Late last week more than a dozen Republican governors declared that they will not build the insurance market exchanges called for by the Affordable Care Act, including prominent names like Bobby Jindal of Louisiana, John Kasich of Ohio, Scott Walker of Wisconsin and Rick Perry of Texas.
On Monday, Mary Fallin of Oklahoma joined them, declaring in a statement that it “does not benefit Oklahoma taxpayers to actively support and fund a new government program that will ultimately be under the control of the federal government.”
The original deadline for states to notify the Department of Health and Human Services on whether they intend to build their own exchange was last Friday, but the administration extended it to Dec. 14.
About a dozen Republican governors are weighing their options, including Chris Christie of New Jersey, Rick Scott of Florida and Terry Branstad of Iowa.
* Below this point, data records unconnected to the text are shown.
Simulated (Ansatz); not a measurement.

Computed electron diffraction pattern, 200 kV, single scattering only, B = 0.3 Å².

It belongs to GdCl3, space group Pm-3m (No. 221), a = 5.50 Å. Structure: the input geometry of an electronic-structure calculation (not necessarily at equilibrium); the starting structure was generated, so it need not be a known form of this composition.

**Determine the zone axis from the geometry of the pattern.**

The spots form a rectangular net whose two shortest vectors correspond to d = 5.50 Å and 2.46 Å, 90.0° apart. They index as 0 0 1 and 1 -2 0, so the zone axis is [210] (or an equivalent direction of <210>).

The decisions carry important implications for the long-term arc of Obamacare, which supporters and opponents alike agree is here to stay now that President Obama has been re-elected.
The Obama administration wants states to build the exchanges so they have an incentive to make the law work. If the federal government takes over, state-level Republicans have a scapegoat in case things go wrong.
The more states stonewall the exchanges, the more it complicates the task of the federal government. One challenge is that the law lacks an automatic funding mechanism for HHS to set up state exchanges. Enrollment is slated to begin next October, and the exchanges are scheduled to start functioning by January 2014.
The Affordable Care Act encourages each state to build and operate its own exchange — a regulated, subsidized marketplace where consumers and small businesses can shop for insurance plans. If a state declines, the federal government has the power under the health care reform law to build one for it.
“This is a federally-mandated exchange with rules dictated by Washington,” Perry wrote in a letter to the Obama administration last Thursday. “It would not be fiscally responsible to put hard-working Texans on the financial hook for an unknown amount of money to operate a system under rules that have not even been written.”
Twenty-three states, mostly Democratic, and Washington, D.C. have said they’ll move forward with the exchanges, either on their own or in partnership with the feds.
Propelling the GOP governors’ stance is a desire to protect themselves politically from accusations of abetting a law that conservatives fervently oppose. Some governors argue that the regulations are too stifling and provide little flexibility for them to construct the marketplaces in accordance with their states’ needs.
“At this point, based on the information we have, states do not have the flexibility to build and manage exchanges in ways that respond to unique needs of their citizens or markets,” Kasich wrote in his Friday letter. “Regardless of who runs the exchange, the end product is the same.”